Making a determined and largely successful effort to recapture the sweep and vision of Beethoven’s original inspiration, the Miró Quartet, based in Austin, Texas, sweep many of the most likely cobwebs off the ‘middle-period’ quartets with readings that pulse with dramatic energy. Working from the 2008 Bärenreiter edition, the Miró use exhilarating speeds, spare textures and virtuoso playing, leavened in the slow movements by a gentle lyricism, to make sure that the music’s impact comes through loud and clear. While this occasionally brusque approach has been more usual with many quartets in Op. 59 No. 3, it is often startling to hear how it increases the surface tension in No. 2. First and foremost, it smooths out the awkward transitional passages so that the momentum can continue unabated, as in the last movement’s delirious whirlwind.

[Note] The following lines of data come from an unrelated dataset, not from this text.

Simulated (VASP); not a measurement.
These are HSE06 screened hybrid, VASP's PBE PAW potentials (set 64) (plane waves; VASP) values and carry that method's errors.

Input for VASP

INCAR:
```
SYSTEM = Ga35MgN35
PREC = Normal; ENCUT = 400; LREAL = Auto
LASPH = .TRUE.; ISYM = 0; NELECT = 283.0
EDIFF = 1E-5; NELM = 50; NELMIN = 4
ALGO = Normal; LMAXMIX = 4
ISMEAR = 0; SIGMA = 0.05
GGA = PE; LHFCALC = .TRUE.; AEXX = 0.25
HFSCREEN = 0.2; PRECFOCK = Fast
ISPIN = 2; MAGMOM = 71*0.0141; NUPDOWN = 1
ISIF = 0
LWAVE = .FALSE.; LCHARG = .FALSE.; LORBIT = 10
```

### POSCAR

If things are not so revolutionary in No. 1 – in fact, the theme russe of the last movement seems positively tame at times – it is compensated for by an Adagio molto e mesto slow movement which is, for once, effectively molto and which benefits impressively from the quartet’s ability to maintain line and structure. Viola player John Largess’s excellent booklet-notes signal the Miró Quartet’s intention ‘to present the ideal performance as Beethoven would have imagined it in his inner ear’, which is of course every quartet’s intention, although rarely realized with as much conviction and actual effect as it is here. Recorded at the University of Texas’s Jessen Recital Hall, the sound is as brilliant as the playing, with an excellent sense of space and wonderful low cello sounds.